And His Search For Roots and Meaning
Words by Erek Bell | Photos by Adam Jönsson and private.

Think what you will about Country music as a genre. Of course, I am not talking about the mainstream here, the Nashville of modernity, and its tendencies to produce and pump out some downright awful music and equally generic “stars”. No, I am talking about real country. The stuff that grips at your heartstrings; the tales and ballads of star crossed lovers, gunfighters, coalminers, average folk from humble backgrounds, all of those that have lost something inherent and essential to the human experience, those who have feelings and experiences that can only be expressed through song and steel guitars, and in doing so, are fighting to get it all back. To me the difference is night and day; good country music is like waking up to a pan of bacon popping and sizzling in its own fat, as the first cup of coffee goes down and the smoke from the morning cigarette hits the tender virgin lungs of the newly waken, it is nourishment and sin all at once, it is pure pleasure. Such Is the case when you listen to the country music stylings of Jens Einer Sorensen, or as I know him, J.Tex.

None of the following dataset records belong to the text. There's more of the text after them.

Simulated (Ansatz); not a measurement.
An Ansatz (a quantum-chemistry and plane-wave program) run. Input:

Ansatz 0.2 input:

“J.Tex new album out and it’s freakin’ great.” Jonas Larsson, Creative director American trails magazine. Get it at Hep Cat Store

His music is a pure and unapologetic statement on the human condition, it is country music at its finest and in its most elemental state. With a music career spanning over three decades, J.Tex is truly a veteran of the genre. His latest album released on HepTown Records, Neon Signs & Little White Lies, is everything one could want from a country album, and so much more. Now this, this stuff is the real country that I was talking about before. Throughout the album, Jens is presenting us with dilemmas, childhood memories, the fallacies of our own nostalgia, and existence. His lyrics, style, and passion for music are little bits and pieces of history in the making, homages to the traditions that are the Country, Roots, and Americana musical genres. The songs presented on this album are like constant little reminders that we and the world around us are all works in progress, that with the passage of time, we grow and change, and that there is always room to wonder. Simply put, it’s to just go with the flow.

I went with the flow and sat down with Jens on one of the last glorious days of the Swedish summer, outside the renowned Scandinavian lifestyle boutique, Hepcat Store in Lund, Sweden, to get the scoop on the man behind the music and the journey that has shaped Neon Signs & Little White Lies.

Hepcat Chit Chat
So Jens, this album, what’s it all about what’s the story behind it?

Well, for a long time, I have wanted to make an album that actually sounds like where I come from, music wise. It’s something to do with me being born in the States but actually growing up in Denmark. That strange thing about knowing that you are from one place, born somewhere, but raised by your grandparents somewhere completely different, which left me asking the question, longing for, wondering, why am I not living with my mother? It was subconscious, but when I was growing up in Scandinavia and everyone else was listening to ABBA, well I was a big fan of Elvis Presley, so I knew there had to be something different about me.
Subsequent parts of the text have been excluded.